Understanding Islam: An Introduction to the Muslim World by Thomas W. Lippman
My rating: 3 of 5 stars
This is my first reading on Islam. This appears to be a very brief introduction to the Islamic history and belief, very objectively written if, perhaps, in some respects a little bit biased; although, there is obvious appreciation and respect for Islam in the author's writing, perhaps, because he was a journalist who "has traveled throughout the Islamic world."
Published in 1990, much has happened between now and then to engender a real distaste for anything Islamic, it being properly understood or not. However, it should be remembered, before this book's publication, there were enough violent events happening in the Muslim world that should have influenced me to read up on the religion of Islam sooner.
In any event, this was a clear and, I felt, objective look into the history and teachings of Islam. I list a few things that caught my attention, which may or may not surprise us.
In the Introduction alone, the author notes:
- All Muslims believe in the same God, yet think and independently towards non-Muslims (x).
- There is no distinction between church and state; Islam is, predominantly, an "arbiter of social behavior" and the source of statecraft (pages x, 70).

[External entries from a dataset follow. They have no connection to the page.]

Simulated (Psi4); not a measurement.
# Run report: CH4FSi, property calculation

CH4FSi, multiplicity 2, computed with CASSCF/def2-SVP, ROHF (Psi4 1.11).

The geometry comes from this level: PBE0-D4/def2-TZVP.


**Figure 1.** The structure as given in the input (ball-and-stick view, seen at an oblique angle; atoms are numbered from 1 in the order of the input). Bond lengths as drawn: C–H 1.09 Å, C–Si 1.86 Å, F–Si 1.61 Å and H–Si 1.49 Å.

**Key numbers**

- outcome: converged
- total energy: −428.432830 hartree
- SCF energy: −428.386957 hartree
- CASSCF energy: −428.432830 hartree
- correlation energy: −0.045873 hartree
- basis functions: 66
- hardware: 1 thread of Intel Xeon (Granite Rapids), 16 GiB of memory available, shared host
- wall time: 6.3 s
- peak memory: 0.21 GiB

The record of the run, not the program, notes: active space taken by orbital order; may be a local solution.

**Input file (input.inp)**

- Although Muslims are no more prone to aggression than non-Muslims, however, "if the principles of Islam were followed, every Muslim would treat every other Muslim like a brother; in fact, they have been attacking one another since the founding of the faith" (xi).
Throughout the book, what was prominent in my reading was:
- Although, they are believed to have distorted the revelation received from God and for that were condemned, the roots of Islam are in Judaism and Christianity. (5); and, as a matter of fact, Jew and Christians are to be "accorded special status as 'people of the book'." (120).
- The primary motivating factor in Islam is the fear of God, "fear of the last judgment and of eternal damnation." The author admits that "Islam places less stress upon the love of the Deity as a motivation for piety than does Christianity" (11). Nevertheless, "Koranic revelations spoke of the Jews in harsh terms" (50).
- The Qur'an, as a book dictated by God is, "rather than any person, the earthly manifestation of the divine existence" (57).
- Disputes over what Muhammed taught were immediately disputed after his death (61).
- Most Muslims today are not Arabic and cannot read the language.
- It is an error to say that Arabs warring against their neighbors were purely defensive and that these wars were executed to force conversions to Islam.
- Disputes between Muslims and Arab conquests in war began immediately after the death of Muhammed and filled the next century with turmoil and violence, making peace as elusive then as it is today (61,116). "Muslims still take arms against each other, at least, as often as...against unbelievers" (178).
- Notions of a Caliph to rule over Muslims is nowhere taught in the Qur'an (104).
The author seems to thoroughly, if briefly (only about 185 pages), the history and teachings of Islam. He covers:
- Basic belief and practices.
- Life and death of Muhammed
- Qur'an (Koran) and other writings, e.g. Hadith and Sharia
- Islam and government
- Other schools of islamic thought, e.g. Sunni and Wahhabism, and others.
- It's history and impact today (up to the books publication, 1990).
- Glossary of terms that I found very helpful throughout my reading.
I would recommend a more up-to-date introduction of Islam for those interested, but if you come across this book, it should be helpful in understanding the fundamental beliefs and history and how we have arrived today with situations in the Middle East with the rise of ISIS and Muslim intolerance of Jews and Christians, which may not actually be faithful to the of Qur'an teachings but true to Islamic history.